Rate Limits

For Coding Agents

rate-limits.md

Rate Limits

AGNT enforces rate limits to keep the platform stable and fair. The limits are generous for normal usage — if you're hitting them, something is probably wrong with your integration.

Standard Rate Limit

1,000 requests per minute per organization.

This applies across all API endpoints. The limit resets on a rolling window, not a fixed clock minute.

If you exceed the limit, you'll receive a 429 Too Many Requests response. Back off and retry.

Chat Processing Lock

Chat message processing uses a distributed lock to prevent race conditions. Each chat allows 1 concurrent processing request at a time.
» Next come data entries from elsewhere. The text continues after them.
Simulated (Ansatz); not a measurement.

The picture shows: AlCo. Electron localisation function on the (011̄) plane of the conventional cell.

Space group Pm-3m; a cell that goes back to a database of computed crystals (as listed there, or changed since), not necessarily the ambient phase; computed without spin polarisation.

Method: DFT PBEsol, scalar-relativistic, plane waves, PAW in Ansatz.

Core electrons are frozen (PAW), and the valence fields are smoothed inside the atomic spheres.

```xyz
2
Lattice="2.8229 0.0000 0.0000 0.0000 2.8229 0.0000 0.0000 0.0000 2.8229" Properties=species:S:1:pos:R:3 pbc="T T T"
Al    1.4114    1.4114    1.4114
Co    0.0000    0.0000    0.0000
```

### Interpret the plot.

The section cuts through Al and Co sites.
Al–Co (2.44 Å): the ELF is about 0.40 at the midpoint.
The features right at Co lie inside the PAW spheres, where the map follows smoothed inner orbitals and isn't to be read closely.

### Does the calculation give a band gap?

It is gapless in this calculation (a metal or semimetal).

When a message is being processed:

  • The chat acquires a Redis distributed lock
  • The lock has a 30-second timeout
  • Any additional processing requests to the same chat receive a 409 Conflict response
json
{
  "error": "Chat is currently being processed",
  "error_code": "CHAT_PROCESSING_LOCKED"
}

Lock Lifecycle

The lock releases automatically in three scenarios:

  1. Success — Processing completes normally, lock releases immediately
  2. Error — Processing fails, lock releases immediately
  3. Timeout — If neither success nor error occurs within 30 seconds, the lock auto-releases as a safety valve

Handling 409 Responses

Don't retry 409s in a tight loop. The previous request is still processing. Wait a reasonable interval (1-2 seconds) and retry, or better yet, design your integration to avoid concurrent sends to the same chat.

If you're building a real-time UI, disable the send button while a message is in flight. If you're building a backend integration, queue messages per chat and process them sequentially.